Women at Work: 40 years of change

Women were paid about half the salary of men 40 years ago, and from the 1930s to the 1970s many were not allowed to work after they married

Marriage bar: between 1933 and 1973 woman teachers had to retire if they married. Photograph: Hans Wild/Time & Life Pictures/Getty

Marriage bar: between 1933 and 1973 woman teachers had to retire if they married. Photograph: Hans Wild/Time & Life Pictures/Getty

 

As Ireland’s 860,000 or so working women set off each day, few are likely to spare a thought for how much life has changed since the marriage bar ended, 40 years ago. Yet a trawl of statistics on working women shows just how much impact the marriage bar had on women.

Introduced in the early 1930s, it prevented women in the Civil Service from working after they married. The bar extended to many private companies.

Censuses show that the effects of this policy were palpable. A third of women were either working or available for work in 1936, but their participation fell in the next five censuses, to a low of 27.3 per cent in 1971.

Some indication of how different life was for working women 40 years ago comes from a pamphlet quoted by The Irish Times that year. Civil Wrongs of Irishwomen, from the Irish Women’s Liberation Movement, noted that the average pay for Irish woman was “a mere 5s 3d, compared with a man’s 9s 6d”.

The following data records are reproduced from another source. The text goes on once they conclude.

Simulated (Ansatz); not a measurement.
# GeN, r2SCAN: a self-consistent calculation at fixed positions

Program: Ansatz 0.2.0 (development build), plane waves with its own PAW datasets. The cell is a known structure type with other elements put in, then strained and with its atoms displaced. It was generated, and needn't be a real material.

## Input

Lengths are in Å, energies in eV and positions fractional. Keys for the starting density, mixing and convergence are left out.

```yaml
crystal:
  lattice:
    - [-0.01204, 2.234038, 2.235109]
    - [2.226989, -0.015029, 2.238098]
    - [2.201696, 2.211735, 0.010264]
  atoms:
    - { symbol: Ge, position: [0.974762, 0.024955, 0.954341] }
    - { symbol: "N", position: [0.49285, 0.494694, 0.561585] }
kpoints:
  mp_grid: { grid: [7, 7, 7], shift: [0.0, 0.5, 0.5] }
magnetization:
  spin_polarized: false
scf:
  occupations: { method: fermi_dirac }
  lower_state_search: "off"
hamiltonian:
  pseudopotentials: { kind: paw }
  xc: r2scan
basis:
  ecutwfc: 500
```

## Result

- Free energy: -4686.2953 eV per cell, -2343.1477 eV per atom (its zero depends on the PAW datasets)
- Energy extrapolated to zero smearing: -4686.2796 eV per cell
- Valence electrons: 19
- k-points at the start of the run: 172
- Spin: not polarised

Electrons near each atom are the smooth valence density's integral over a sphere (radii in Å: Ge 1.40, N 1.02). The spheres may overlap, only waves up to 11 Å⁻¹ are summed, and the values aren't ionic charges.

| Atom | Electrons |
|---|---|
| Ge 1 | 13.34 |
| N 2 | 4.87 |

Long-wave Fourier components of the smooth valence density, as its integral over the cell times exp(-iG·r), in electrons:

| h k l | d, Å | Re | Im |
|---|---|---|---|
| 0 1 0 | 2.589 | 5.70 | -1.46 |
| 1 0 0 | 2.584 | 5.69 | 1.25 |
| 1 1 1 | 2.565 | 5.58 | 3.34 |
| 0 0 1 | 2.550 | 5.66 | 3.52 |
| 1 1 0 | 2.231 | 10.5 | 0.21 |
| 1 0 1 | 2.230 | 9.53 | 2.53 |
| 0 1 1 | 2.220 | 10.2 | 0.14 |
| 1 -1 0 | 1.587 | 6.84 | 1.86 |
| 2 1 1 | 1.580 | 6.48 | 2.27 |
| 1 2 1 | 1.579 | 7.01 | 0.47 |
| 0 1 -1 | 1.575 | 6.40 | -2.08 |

It said that, although a third of the 702,000 workers in Ireland were women, just 1 per cent worked in the higher professions and just 6 per cent were in managerial roles. Although 12 per cent were teachers and nurses, “most working women in Ireland are factory-workers, waitresses, typists or shop assistants”.

Although the marriage bar was abolished in 1973 (and earlier for women teachers), it took some time for the number of women to rise again in the workforce.

Since 1986 the number of women in the workplace, or seeking work, has grown continuously. The gap between the proportion of men and women at or seeking work is now at its lowest ever.

Tax-individualisation policies introduced by Charlie McCreevy, as minister for finance, at the turn of the millennium changed the rules to favour married couples where both spouses were earning over those where only one partner was working. The policy was clearly designed to increase the workforce in order to feed a young and hungry Celtic Tiger.

In 1996, before tax individualisation, slightly more than 500,000 women had jobs. By 2002 that figure had grown by more than a third, to 678,334 – the single largest intercensus jump in the number of working women in the history of the State.

Even today a married couple where both partners are working can earn up to €32,800 each while remaining in the 20 per cent income-tax band. A couple where only one partner is earning will pay the marginal rate of 41 per cent on income above €41,800.

The rise in the number of women in the workforce correlates with the average age at which women first give birth.

In 1955 the average age of a first-time mother was 27.5, a figure that fell to a low of 24.8 in 1975. Since then the average age has risen pretty much consistently, reaching 29.9 in 2012.

And so the numbers staying at home dropped. In the 1981 census 55 per cent of women over the age of 15 classed themselves as “looking after home/family”, compared with just 17.5 per cent three decades later.

There is still a marked difference in the employment rates of women who have children. CSO figures from 2011 looked at employment among couples and lone parents aged between 20 and 44. They showed that 85.7 per cent of women without children were employed, slightly more than the percentage of men employed.

But women whose youngest child was under three were less likely to work, with just 57 per cent in the workplace (compared with 79 per cent of men). For women whose youngest child was aged between four and five, the employment rate was even lower, with 51.5 per cent in employment compared with almost three-quarters of men.

Once their youngest child had reached six the employment rate among women rose to 58 per cent, compared with almost 77 per cent of men.

The ways in which men and women work are also very different. According to CSO quarterly national household survey figures from 2011, the average working week for a woman was 30.6 hours, compared with 39 hours for men. The figures (below right) also show that three times as many women were in part-time work (29 hours or less) than their male counterparts, the implication being that more women than men choose to work part time after having children.

As women are only too aware, the other big difference is the gender pay gap, a topic that will be addressed in detail later in this series, along with the glass ceiling and occupation segregation, or the tendency of many industries to remain primarily the domain of one sex.